In an op-ed published today by Rabbi Donniel Hartman, we learn that killing “known terrorist leaders” who have “blood on their hands,” and who have expressed a desire to continue their killing, is not only permitted under Jewish law, is not only commanded as a form of self-defense, but should be praised as an act of tikkun olam, of repairing the world.
Before I criticize this position, I would like to go on record that I know Rabbi Hartman, and I admire his leadership of the Hartman Institute in Jerusalem, where I have been invited annually to be part of a “philosophers’ group.” So I am glad that his op-ed gives me the opportunity to commend his work, as well as to disagree vehemently with his position. Our dispute is “for the sake of heaven.” I also want to acknowledge that the point of the op-ed was actually to restrain the natural feelings of hatred and demonization for the other that people feel when under attack.

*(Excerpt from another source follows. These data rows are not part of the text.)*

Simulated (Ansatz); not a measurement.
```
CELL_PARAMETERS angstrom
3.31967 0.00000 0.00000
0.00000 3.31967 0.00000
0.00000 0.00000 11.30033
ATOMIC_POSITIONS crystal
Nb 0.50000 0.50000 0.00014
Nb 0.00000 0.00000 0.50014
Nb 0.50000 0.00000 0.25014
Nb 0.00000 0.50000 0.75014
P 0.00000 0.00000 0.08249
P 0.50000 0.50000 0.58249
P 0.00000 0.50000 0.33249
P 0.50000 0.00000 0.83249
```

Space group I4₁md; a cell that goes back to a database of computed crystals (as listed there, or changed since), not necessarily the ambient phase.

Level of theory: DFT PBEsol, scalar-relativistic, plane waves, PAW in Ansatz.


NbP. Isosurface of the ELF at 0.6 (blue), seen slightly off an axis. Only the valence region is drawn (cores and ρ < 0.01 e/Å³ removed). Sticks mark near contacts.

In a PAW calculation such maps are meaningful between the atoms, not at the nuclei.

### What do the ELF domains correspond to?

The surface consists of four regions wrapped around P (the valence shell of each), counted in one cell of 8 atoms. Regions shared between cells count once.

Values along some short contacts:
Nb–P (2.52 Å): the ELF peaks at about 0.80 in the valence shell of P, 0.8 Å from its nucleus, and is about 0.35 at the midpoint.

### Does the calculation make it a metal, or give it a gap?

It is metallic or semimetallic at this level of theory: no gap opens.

Let me start by saying that, contrary to what Rabbi Hartman writes, the morality of extra-judicial killings is highly debated and not at all clear. On just war theory, as I wrote below, a pre-emptive strike against an enemy is permissible only when a) the enemy’s attack is imminent; b) the response is proportionate to the threat, and c) no other recourse is possible. I mention, as an aside, that it is possible to find parallels for these three conditions in the Jewish law of self-defense. In initially justifying Israel’s decision to assassinate Zuhir al-Qaisi, Rabbi Hartman assumes that all these conditions obtained. This in itself is a good sign. (Note that American’s assassination of Osama Bin Laden was not justified through an appeal to knowledge of an imminent attack he was planning. So if an attack wasn’t imminent, Rabbi Hartman could not consistently approve even Osama bin Laden’s assassination.) By declaring the necessity of the “imminence” requirement Rabbi Hartman distances himself from many of his fellow Israelis, to judge from the press reports.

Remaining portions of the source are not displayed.